Opposition activists were ecstatic as the results were announced shortly after midnight - with 88 percent of the vote counted, the trend was declared irreversible by elections council chief Tibisay Lucena.
Some shed tears. Others began chanting: "And now he's going away!"
But even a central opposition leader acknowledged Monday that it will be a hard slog to erode Chavez's impressive power over the machinery of state.
"We the opposition can't, nor do we want, to present a project to compete with the government's," Leopoldo Lopez, mayor of one of Caracas' wealthiest districts, told reporters.
Foes of the reform effort - including Roman Catholic leaders, press freedom groups, human rights groups and prominent business leaders - said it would have granted Chavez unchecked power and imperiled basic rights.
There were even fears property would be confiscated if the ballot issue won, and the Caracas Stock Exchange gained 4.3 percent on Monday.
Financial analysts said they expected the influence of private capital to continue to erode. Chavez is "still bent on deepening state control of the economy and centralizing power in the executive," Alberto Ramos of Goldman Sachs wrote in a research note.

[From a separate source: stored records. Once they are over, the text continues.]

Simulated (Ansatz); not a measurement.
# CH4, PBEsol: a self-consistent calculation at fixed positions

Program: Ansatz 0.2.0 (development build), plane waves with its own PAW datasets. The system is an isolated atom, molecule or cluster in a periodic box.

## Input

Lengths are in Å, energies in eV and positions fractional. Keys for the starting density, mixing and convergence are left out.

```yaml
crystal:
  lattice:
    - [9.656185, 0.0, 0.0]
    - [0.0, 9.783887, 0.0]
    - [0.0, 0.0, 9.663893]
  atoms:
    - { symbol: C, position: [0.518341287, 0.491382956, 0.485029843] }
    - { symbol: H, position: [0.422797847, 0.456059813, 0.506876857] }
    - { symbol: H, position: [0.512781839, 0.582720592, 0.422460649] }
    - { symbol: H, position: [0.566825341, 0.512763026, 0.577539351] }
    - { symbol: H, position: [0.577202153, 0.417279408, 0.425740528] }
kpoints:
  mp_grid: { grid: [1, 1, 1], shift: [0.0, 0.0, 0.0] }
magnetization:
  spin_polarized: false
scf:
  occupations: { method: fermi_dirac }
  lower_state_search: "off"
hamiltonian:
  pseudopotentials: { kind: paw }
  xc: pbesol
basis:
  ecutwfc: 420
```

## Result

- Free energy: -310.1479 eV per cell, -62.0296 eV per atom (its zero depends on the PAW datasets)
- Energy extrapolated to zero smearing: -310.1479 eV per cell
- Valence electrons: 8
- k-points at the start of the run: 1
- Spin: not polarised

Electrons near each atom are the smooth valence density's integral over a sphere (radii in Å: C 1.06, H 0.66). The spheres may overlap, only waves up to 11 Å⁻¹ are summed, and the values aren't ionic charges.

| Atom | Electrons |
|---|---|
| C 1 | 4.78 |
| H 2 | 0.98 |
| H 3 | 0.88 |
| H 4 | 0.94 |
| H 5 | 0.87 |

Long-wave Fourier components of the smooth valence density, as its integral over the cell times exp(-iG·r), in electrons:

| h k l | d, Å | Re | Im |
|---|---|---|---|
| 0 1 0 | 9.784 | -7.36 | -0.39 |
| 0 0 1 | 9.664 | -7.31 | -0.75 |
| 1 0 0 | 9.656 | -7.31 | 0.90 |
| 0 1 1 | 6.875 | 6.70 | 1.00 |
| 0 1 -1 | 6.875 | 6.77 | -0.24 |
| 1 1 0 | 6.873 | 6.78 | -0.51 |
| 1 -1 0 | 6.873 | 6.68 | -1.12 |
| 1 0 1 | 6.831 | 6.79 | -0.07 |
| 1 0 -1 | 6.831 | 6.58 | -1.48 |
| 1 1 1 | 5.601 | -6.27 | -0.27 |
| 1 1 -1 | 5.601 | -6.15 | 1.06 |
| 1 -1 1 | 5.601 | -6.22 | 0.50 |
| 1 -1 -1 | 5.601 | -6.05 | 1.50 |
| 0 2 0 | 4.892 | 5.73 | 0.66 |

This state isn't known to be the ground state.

Chavez told reporters at the presidential palace that the outcome of Sunday's balloting had taught him that "Venezuelan democracy is maturing." His respect for the verdict, he asserted, proves he is a true democrat.
"From this moment on, let's be calm," he proposed, asking for no more street violence like the clashes that marred pre-vote protests. "There is no dictatorship here."
The White House took note of Chavez's setback.
"We congratulate the people of Venezuela on their election and their continued desire to live in freedom and democracy," National Security Council spokesman Gordon Johndroe said.
Chavez, who was briefly ousted in a failed 2002 coup, blamed the loss on low turnout among the very supporters who re-elected him a year ago with 63 percent of the vote.
Seven in ten eligible voters cast ballots then. This time it was just 56 percent.
The defeated reform package would have created new types of communal property, let Chavez handpick local leaders under a redrawn political map and suspend civil liberties during extended states of emergency. Without the overhaul, Chavez will be barred from running again in 2012.
Other changes would have shortened the workday from eight hours to six, created a social security fund for millions of informal laborers and promoted communal councils where residents decide how to spend government funds.
Chavez's assuaging words - "don't be sad," he told supporters - didn't stop Nelly Hernandez, a 37-year-old street vendor, from crying as she wandered outside the presidential palace early Monday amid broken beer bottles as government workers took apart a stage mounted earlier for a victory fete.
"It's difficult to accept this, but Chavez has not abandoned us, he'll still be there for us," she said between sobs.
A close ally of Cuba's Fidel Castro, Chavez has redistributed more oil wealth than past Venezuelan leaders, and has also aided Latin American allies including Bolivia, Ecuador and Nicaragua that have followed Venezuela's turn to the left.
"He is a man who feels for the people, a man who has suffered, a man who comes from below," Carlos Orlando Vega, a 47-year-old carpenter's assistant, said outside a polling station in a Caracas slum on Sunday.
Vega is among tens of thousands of Venezuelans who, under Chavez, have new government-provided homes.
Chavez urged calm and restraint after his Sunday setback.
"I wouldn't have wanted that Pyrrhic victory," he said, suggesting a small margin wouldn't have been enough of a mandate.
Tensions surged in the weeks ahead of Sunday's vote, with university students leading protests and occasionally clashing with police and Chavista groups.
Chavez had warned opponents against inciting violence before the vote, and threatened to cut off oil exports to the United States if the Bush administration interfered.
Chavez, 53, also suffered some high-profile defections by political allies, including former defense minister Gen. Raul Baduel.
Early Monday, Baduel reminded fellow Venezuelans that Chavez still wields special decree powers thanks to a pliant National Assembly packed with his supporters.
"These results can't be recognized as a victory," Baduel told reporters,
Baduel, who as defense minister helped Chavez turn back the 2002 putsch, said Venezuela can only be properly united by convening a popularly elected assembly to rewrite its constitution.
Chavez has progressively steamrollered a fractured opposition since he was first elected in 1998, and his allies now control most elected posts.
All was reported calm during Sunday's voting but 45 people were detained, most for committing ballot-related crimes like "destroying electoral materials," said Gen. Jesus Gonzalez, chief of a military command overseeing security.